I'm practicing drawing and painting with perspective inside Photoshop. This is nothing special, I only drew the foreground building, the background is an overlay, and to tidy things up I gave it some light rays, and texture overlays. I also was trying to get used to Horrible Death's method of painting in Hard Light mode. I still don't get how people get their perspective drawings not to come out all squishy and distorted as hell. Any tips would be great. Let me know what you think. Thanks.
Alex
Replies
simple one point perspective painting.
Alex
1.)Lay out your horizon and vanishing points using guides, as they can be dragged far off the canvas, and will remain there. The reason for this is if you're using 2 or 3 point perspective and your vanishing points are too close together you get a sort of "fish-eye" compression, which can look cool...but it can also look annoyingly artificial. Anyway, here's a image to illustrate step 1.

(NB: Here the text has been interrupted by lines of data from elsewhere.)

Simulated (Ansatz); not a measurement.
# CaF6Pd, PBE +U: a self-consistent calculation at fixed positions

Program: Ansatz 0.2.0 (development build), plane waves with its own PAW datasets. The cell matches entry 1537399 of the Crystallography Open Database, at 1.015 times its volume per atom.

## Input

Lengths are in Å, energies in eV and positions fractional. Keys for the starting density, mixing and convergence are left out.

For Step 2 I lay out a perspective grid, drawing lines radiating from the two (or however many you are using) vanishing points using the line tool. Once I get all the lines I want I select all the shape layers that were created with the line tool, merge them into one rasterized layer, and drop the opacity down to like 10 to 20%, whatever, just to keep the lines from being obtrusive.
BTW the lines outside of your canvas will disappear, the only reason mine remained was because I drew them over the screen grab :P
Then I use that perspective grid to kind of spark my imagination. This is also time to think about composition. Which is a WHOLE OTHER beast...anyway, I figure out where I want things basically and using the guides I draw another set of lines specifically for my building. At this stage you can get really elaborate, or go simple, its up to you, however planning stuff like this out, while it can be tiresome and not the super fun wonderland the brochure promised, NEVER HURTS. Once you've layed out some lines you like, do the same as in the last step, however keep the lines dark enough to see over the original gid. Anyway, here's a quick thing I banged out just to illustrate.
From there its basically just approached like any other illustration...pick a mood and light source, figure out your materials and start rendering!
I hope that helps...also, thats just a method of working that I've figured out. I'm sure there's 1000 other, probably better ways of doing it.